| R-miss-tastic

Fri Apr 04, 2025

Package:

mixgb

Authors:

Yongshi Deng [aut, cre], Thomas Lumley [ths]

Category:

Single Imputation, Analysis for Incomplete Data

Use-Cases:

Multiple imputation for large datasets.

Popularity:

Description:

Multiple imputation using ‘XGBoost’, subsampling, and predictive mean matching as described in Deng and Lumley (2023) doi:10.1080/10618600.2023.2252501. The package supports various types of variables, offers flexible settings, and enables saving an imputation model to impute new data. Data processing and memory usage have been optimised to speed up the imputation process.

Algorithms for Imputation:

impute_new(): Impute new data with a saved mixgb imputer object
mixgb(): This function is used to generate multiply-imputed datasets using XGBoost, subsampling and predictive mean matching (PMM),
mixgb_cv(): Use cross-validation to find the optimal nrounds for an Mixgb imputer. Note that this method relies on the complete cases of a dataset to obtain the optimal nrounds.

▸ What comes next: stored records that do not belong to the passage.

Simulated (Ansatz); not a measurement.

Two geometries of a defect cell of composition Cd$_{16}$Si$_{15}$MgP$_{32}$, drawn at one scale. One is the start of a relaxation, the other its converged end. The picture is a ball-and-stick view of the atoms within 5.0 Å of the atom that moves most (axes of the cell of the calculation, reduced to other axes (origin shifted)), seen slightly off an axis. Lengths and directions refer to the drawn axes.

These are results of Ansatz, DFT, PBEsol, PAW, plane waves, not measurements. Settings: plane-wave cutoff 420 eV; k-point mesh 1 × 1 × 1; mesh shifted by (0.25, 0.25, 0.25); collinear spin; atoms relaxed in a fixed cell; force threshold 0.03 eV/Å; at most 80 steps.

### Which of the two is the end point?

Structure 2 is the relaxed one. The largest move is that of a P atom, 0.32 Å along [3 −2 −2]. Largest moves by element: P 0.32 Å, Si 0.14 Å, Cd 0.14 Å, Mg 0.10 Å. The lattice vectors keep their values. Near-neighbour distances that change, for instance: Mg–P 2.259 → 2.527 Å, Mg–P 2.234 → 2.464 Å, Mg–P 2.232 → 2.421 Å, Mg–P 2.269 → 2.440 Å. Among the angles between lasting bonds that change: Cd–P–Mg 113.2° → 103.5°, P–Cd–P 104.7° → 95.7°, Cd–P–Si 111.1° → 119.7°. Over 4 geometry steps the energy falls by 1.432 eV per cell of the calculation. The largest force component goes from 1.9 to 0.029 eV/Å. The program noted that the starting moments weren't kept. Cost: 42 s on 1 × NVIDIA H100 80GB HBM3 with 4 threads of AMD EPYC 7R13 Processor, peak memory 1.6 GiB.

Algorithms for Amputation:

createNA() - This function creates missing values under the missing complete at random (MCAR) mechanism. It is for demonstration purposes only.

Datasets:

nhanes3 - A small subset of the NHANES III (1988-1994) newborn data,
nhanes3_newborn - NHANESIII (1988-1994) newborn data.

Further Information:

Package repository: https://github.com/agnesdeng/mixgb
Documentation: https://www.rdocumentation.org/packages/mixgb/versions/1.5.2/topics/mixgb
Yongshi Deng, Thomas Lumley, “Multiple Imputation Through XGBoost”, https://doi.org/10.1080/10618600.2023.2252501

Input:

data.frame